This news release contains certain financial information that has been derived from our unaudited consolidated financial statements for the year ended 2017.
Oil and Gas Advisories
The reserves estimates contained in this news release represent our gross reserves as at December 31, 2017 and are defined under NI 51-101, as our interest before deduction of royalties and without including any of our royalty interests. It should not be assumed that the present worth of estimated future net revenues presented in the tables above represents the fair market value of the reserves. There is no assurance that the forecast prices and costs assumptions will be attained and variances could be material. The recovery and reserves estimates of our crude oil, natural gas liquids and natural gas reserves provided herein are estimates only and there is no guarantee that the estimated reserves will be recovered. Actual crude oil, natural gas and natural gas liquids reserves may be greater than or less than the estimates provided herein.
All future net revenues are estimated using forecast prices, arising from the anticipated development and production of our reserves, net of the associated royalties, operating costs, development costs, and abandonment and reclamation costs and are stated prior to provision for interest and general and administrative expenses. Future net revenues have been presented on a before tax basis. Estimated values of future net revenue disclosed herein do not represent fair market value.
The estimates of reserves and future net revenue for individual properties may not reflect the same confidence level as estimates of reserves and future net revenue for all properties, due to the effects of aggregation.
To provide a single unit of production for analytical purposes, natural gas production and reserves volumes are converted mathematically to equivalent barrels of oil (boe). We use the industry-accepted standard conversion of six thousand cubic feet of natural gas to one barrel of oil (6 mcf = 1 bbl). The 6:1 boe ratio is based on an energy equivalency conversion method primarily applicable at the burner tip. It does not represent a value equivalency at the wellhead and is not based on either energy content or current prices. While the boe ratio is useful for comparative measures and observing trends, it does not accurately reflect individual product values and might be misleading, particularly if used in isolation. As well, given that the value ratio, based on the current price of crude oil to natural gas, is significantly different from the 6:1 energy equivalency ratio, using a 6:1 conversion ratio may be misleading as an indication of value.

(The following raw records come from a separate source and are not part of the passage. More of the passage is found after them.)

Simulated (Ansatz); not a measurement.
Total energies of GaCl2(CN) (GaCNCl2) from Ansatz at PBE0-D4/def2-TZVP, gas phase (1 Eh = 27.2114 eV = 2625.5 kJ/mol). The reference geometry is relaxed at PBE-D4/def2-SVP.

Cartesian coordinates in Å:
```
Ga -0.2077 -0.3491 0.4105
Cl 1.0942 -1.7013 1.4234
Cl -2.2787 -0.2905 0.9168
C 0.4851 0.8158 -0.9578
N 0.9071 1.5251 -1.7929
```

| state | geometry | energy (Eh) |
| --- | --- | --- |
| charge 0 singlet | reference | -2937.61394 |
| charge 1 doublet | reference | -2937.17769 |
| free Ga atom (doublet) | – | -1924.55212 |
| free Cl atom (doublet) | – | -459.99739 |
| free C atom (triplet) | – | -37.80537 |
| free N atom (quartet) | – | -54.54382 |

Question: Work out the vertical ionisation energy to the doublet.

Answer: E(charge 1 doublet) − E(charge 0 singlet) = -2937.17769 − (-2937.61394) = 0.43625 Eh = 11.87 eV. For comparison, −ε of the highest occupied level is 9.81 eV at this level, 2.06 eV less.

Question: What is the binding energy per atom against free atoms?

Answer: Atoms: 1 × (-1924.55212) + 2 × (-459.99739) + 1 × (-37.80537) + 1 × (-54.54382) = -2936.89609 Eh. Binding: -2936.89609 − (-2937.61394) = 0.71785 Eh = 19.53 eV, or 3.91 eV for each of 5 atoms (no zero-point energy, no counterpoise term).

This news release contains metrics commonly used in the oil and natural gas industry, such as "recycle ratio", "finding and development costs" or "F&D costs", "F&D recycle ratio", "finding development and acquisition costs" or "FD&A costs", "FD&A recycle ratio" "operating netbacks", "reserve life index" and "net asset value". These oil and gas metrics have been prepared by management and do not have standardized meanings or standard methods of calculation and therefore such measures may not be comparable to similar measures used by other companies and should not be used to make comparisons. Such metrics have been included in this news release to provide readers with additional measures to evaluate Bonavista's performance, however, such measures are not reliable indicators of Bonavista's future performance and future performance may not compare to Bonavista's performance in previous periods and therefore such metrics should not be unduly relied upon. Management uses these oil and gas metrics for its own performance measurements and to provide securityholders with measures to compare Bonavista's operations over time. Readers are cautioned that the information provided by these metrics, or that can be derived from the metrics presented in this news release, should not be relied upon for investment or other purposes.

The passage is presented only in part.